For the first time, college athletes will be paid by the NCAA.

The NCAA on Monday reached a settlement to pay $20 million to current and former major college football and men’s basketball players for using their likenesses in video games.

The players claimed the NCAA had illegally used their names, images and likeness in Electronic Arts’ NCAA Football, Basketball and March Madness games.

In all, $60 million will be paid to players. Last month, EA and the Collegiate Licensing Co. reached a $40 million settlement with players whose likenesses were used in the games. The college sports games are no longer made by EA.

The video-game case against the NCAA was filed by former Nebraska and Arizona State quarterback Sam Keller and was set to go to trial next March. The case also was once part of a lawsuit filed by former UCLA basketball star Ed O’Bannon.

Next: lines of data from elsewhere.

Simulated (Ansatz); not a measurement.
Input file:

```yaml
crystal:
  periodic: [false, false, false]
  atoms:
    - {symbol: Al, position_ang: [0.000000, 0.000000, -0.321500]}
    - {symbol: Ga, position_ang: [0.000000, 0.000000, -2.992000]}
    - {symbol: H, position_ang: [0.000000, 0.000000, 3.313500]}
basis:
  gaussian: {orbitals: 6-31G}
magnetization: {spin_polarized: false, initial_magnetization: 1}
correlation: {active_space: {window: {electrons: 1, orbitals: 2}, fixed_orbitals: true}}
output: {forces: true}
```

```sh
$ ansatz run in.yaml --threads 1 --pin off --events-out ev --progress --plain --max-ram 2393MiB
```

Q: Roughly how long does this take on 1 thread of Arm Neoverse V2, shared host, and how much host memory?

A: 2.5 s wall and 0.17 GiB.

Keller’s case was separated from O’Bannon’s, and the settlement was announced as the O’Bannon trial opened in Oakland, Calif. O’Bannon’s lawsuit will determine whether college athletes can profit from their names, images and likenesses. If he wins, athletes likely would be able to sell their signatures, which is against NCAA rules.

The NCAA settlement will award athletes who played for certain schools in the years the games were sold. The NCAA will grant a waiver to current athletes who were in the video games and allow them to share in the settlement.

Steve Berman, the managing partner of the law firm Hagens Berman and lead attorney in the Keller case, said precedent was set.

“This is the first time in the history of the NCAA that the organization is paying student-athletes for rights related to their play on the field, compensating them for their contribution to the profit-making nature of college sports,” Berman said in an email news release.

But Donald Remy, the NCAA’s chief legal officer, told The New York Times that this isn’t “pay for play.”

“In no event do we consider this settlement pay for athletics performance,” Remy said.

The NCAA sees the settlement as “an appropriate opportunity to provide complete closure,” to the case.

In the O’Bannon case, the former UCLA basketball star testified that he spent 40-45 hours a week on basketball.

“I was an athlete masquerading as a student,” O’Bannon said. “I was there strictly to play basketball. I did basically the minimum to make sure I kept my eligibility academically so I could continue to play.”

O’Bannon filed suit five years ago after discovering his image was being used in an EA Sports video.

In cross-examination, Glenn Pomerantz, the NCAA’s lead attorney, asked O’Bannon about his college experience.

“Is this free UCLA education something that is still very valuable to you today?” Pomerantz asked.

“Yes, it is,” O’Bannon said.

The O’Bannon lawsuit doesn’t seek monetary damages. It asks U.S. District Judge Claudia Wilken to change NCAA rules. She, not a jury, will decide the case.

Roger Noll, a Stanford University economist who testified for the plaintiffs, said that athletes haven’t shared in the financial growth of college sports while coaches’ salaries had increased by 512 percent since 1985. He testified that the NCAA acts as a cartel by fixing the prices of scholarships for athletes and not allowing them to cash in on their names, images or likenesses.

The NCAA is expected to argue that student-athletes have several financial advantages and could cite research conducted by USA Today that an athletic scholarship is worth up to $120,000 annually when factoring in goods, services and future earnings. And athletes who don’t receive athletic scholarships have other financial aid available to them, including academic scholarships and federal Pell Grants.